Re: Changing shared_buffers without restart - Mailing list pgsql-hackers

From Jim Nasby
Subject Re: Changing shared_buffers without restart
Date
Msg-id CAMFBP2o9LXeB=znFzz8_0jL30jw=grd6m91Jv94yL6axpiJRgg@mail.gmail.com
Whole thread Raw
In response to Re: Changing shared_buffers without restart  (Dmitry Dolgov <9erthalion6@gmail.com>)
List pgsql-hackers
On Fri, Jul 4, 2025 at 9:42 AM Dmitry Dolgov <9erthalion6@gmail.com> wrote:
> On Fri, Jul 04, 2025 at 02:06:16AM +0200, Tomas Vondra wrote:

...
 
> 10) what to do about stuck resize?
>
> AFAICS the resize can get stuck for various reasons, e.g. because it
> can't evict pinned buffers, possibly indefinitely. Not great, it's not
> clear to me if there's a way out (canceling the resize) after a timeout,
> or something like that? Not great to start an "online resize" only to
> get stuck with all activity blocked for indefinite amount of time, and
> get to restart anyway.
>
> Seems related to Thomas' message [2], but AFAICS the patch does not do
> anything about this yet, right? What's the plan here?

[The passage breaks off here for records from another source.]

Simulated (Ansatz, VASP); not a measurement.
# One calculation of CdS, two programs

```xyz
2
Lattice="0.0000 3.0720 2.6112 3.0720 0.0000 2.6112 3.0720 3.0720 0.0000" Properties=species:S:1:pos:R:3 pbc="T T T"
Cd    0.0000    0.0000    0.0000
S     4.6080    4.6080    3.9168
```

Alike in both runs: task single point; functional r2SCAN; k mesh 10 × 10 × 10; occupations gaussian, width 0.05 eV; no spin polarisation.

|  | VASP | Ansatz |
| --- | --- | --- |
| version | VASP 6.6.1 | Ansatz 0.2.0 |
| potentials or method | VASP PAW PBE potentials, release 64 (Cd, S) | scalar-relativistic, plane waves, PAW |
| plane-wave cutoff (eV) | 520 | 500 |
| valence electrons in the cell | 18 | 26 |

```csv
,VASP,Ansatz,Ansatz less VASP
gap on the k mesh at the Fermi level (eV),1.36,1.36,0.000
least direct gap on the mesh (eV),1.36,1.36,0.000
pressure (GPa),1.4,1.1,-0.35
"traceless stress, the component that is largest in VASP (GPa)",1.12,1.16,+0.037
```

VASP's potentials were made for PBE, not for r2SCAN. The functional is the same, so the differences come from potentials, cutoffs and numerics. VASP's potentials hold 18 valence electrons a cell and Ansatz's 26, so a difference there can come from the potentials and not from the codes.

It's another open discussion right now, with an idea to eventually allow
canceling after a timeout. I think canceling when stuck on buffer
eviction should be pretty straightforward (the evition must take place
before actual shared memory resize, so we know nothing has changed yet),
but in some other failure scenarios it would be harder (e.g. if one
backend is stuck resizing, while other have succeeded -- this would
require another round of synchronization and some way to figure out what
is the current status).

From a user standpoint, I would expect any kind of resize like this to be an online operation that happens in the background. If this is driven by a GUC I don't see how it could be anything else, but if something else is decided on I think it'd just be pain to require a session to stay connected until a resize was complete. (Of course we'd need to provide some means of monitoring a resize that was in-process, perhaps via a pg_stat_progress view or a system function.)

Also, while I haven't fully followed discussion about how to synchronize backends, I will say that I don't think it's at all unreasonable if a resize doesn't take full effect until every backend has at minimum ended any running transaction, or potentially even returned back to the equivalent of `PostgresMain()` for that type of backend. Obviously it'd be nicer to be more responsive than that, but I don't think the first version of the feature has to accomplish that.

For that matter, I also feel it'd be fine if the first version didn't even support shrinking shared buffers.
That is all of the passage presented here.